A pink building at 2301 Orleans Avenue in Treme serves the same fried chicken and gumbo that fed Civil Rights leaders when they couldn’t meet anywhere else in segregated New Orleans. Dooky Chase’s Restaurant has operated since 1941 as a Creole fine dining institution where the food and the history matter equally.
Chef Leah Chase ran the kitchen from 1946 until her death in 2019 at age 96. She turned her in-laws’ sandwich shop into white-tablecloth Creole dining when Black people couldn’t eat at most New Orleans restaurants. During the 1960s, Civil Rights organizers met in the upstairs dining room to plan voter registration drives and protests. Martin Luther King Jr., Thurgood Marshall, and local NAACP leaders ate Leah’s gumbo while planning integration strategy. The restaurant was neutral ground where Black and white organizers could meet without police harassment.
Leah Chase earned the title “Queen of Creole Cuisine” by cooking traditional Creole food without shortcuts. Her fried chicken uses a specific buttermilk brine and seasoned flour recipe. The chicken is browned in cast iron, then finished in the oven so it stays moist inside the crispy coating. $18 for a quarter chicken with two sides. Order it. This is what fried chicken tastes like when someone who cooked it for 70 years makes it.
The gumbo changes daily. Thursday is gumbo z’herbes, a meatless green gumbo traditionally served on Holy Thursday. It contains seven or more greens: collards, mustard greens, turnip greens, spinach, cabbage, parsley, watercress. The number of greens brings good luck. The gumbo is thick, earthy, deeply flavored. Other days feature seafood gumbo or chicken and sausage. $9 for a cup, $12 for a bowl.
The lunch buffet runs Tuesday-Friday 11am-3pm for $25. It includes rotating Creole dishes: smothered chicken, red beans and rice, stuffed bell peppers, jambalaya, macaroni and cheese, greens. The buffet shows home-style Creole cooking, the food Leah Chase cooked for her family.
The restaurant walls display African American art collected by Leah Chase over decades. Works by Elizabeth Catlett, John Biggers, and local New Orleans artists cover every wall. The collection is worth millions. Leah believed art belonged in public spaces where Black people could see themselves represented. The restaurant functions as an unofficial gallery.

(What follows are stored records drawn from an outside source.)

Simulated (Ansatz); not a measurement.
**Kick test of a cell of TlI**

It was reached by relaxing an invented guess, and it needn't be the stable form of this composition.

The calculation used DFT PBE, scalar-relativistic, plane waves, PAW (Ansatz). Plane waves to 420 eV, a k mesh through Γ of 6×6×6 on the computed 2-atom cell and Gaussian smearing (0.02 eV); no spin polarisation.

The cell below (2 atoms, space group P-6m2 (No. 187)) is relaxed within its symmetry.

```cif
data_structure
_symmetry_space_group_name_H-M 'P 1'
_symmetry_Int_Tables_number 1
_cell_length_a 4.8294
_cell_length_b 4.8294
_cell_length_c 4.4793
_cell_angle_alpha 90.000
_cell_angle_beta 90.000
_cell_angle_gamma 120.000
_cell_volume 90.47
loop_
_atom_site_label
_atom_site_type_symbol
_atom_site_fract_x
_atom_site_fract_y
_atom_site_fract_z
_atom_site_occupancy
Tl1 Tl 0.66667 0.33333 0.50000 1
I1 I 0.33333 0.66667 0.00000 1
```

Dooky Chase’s reopened in 2007 after Hurricane Katrina flooded the building with eight feet of water. Leah Chase was 84 years old. She rebuilt the restaurant, the kitchen, and the art collection. She cooked until weeks before her death.
The current kitchen is run by Leah’s family including daughter-in-law Zella Chase Palmer and granddaughter Cleo Robinson. They cook Leah’s recipes. The fried chicken tastes the same. The gumbo follows her methods. The restaurant maintains standards Leah set.
Dooky Chase’s operates Tuesday-Thursday 11am-3pm, Friday 11am-3pm and 5pm-9pm, Saturday 5pm-9pm. Closed Sunday-Monday. Dinner requires reservations. Phone: (504) 821-0600. The restaurant books up weeks in advance for Friday and Saturday dinner. Lunch is easier to get into with walk-ins accepted.
The dining room has white tablecloths, chandeliers, and formal service. This is dress-up dining, not casual eating. The restaurant expects respect for the space and the history. No tank tops, no flip-flops at dinner.
Prices run $18-32 for main dishes at dinner. The buffet is $25 at lunch. This is fine dining by New Orleans standards, affordable compared to most white-tablecloth restaurants. You’re paying for history and tradition as much as food.
Treme is the oldest Black neighborhood in America. Dooky Chase’s sits in the heart of it, three blocks from Congo Square where enslaved people gathered on Sundays. The restaurant is surrounded by Creole cottages, second-line parade routes, and the Backstreet Cultural Museum. Eating here connects you to Black New Orleans history in ways tourist restaurants can’t.
Leah Chase cooked for presidents, fed protesters, survived Katrina, and rebuilt at 84. She refused to retire. The restaurant represents her life’s work and the Civil Rights Movement’s meeting place. The fried chicken is excellent. The history makes it essential.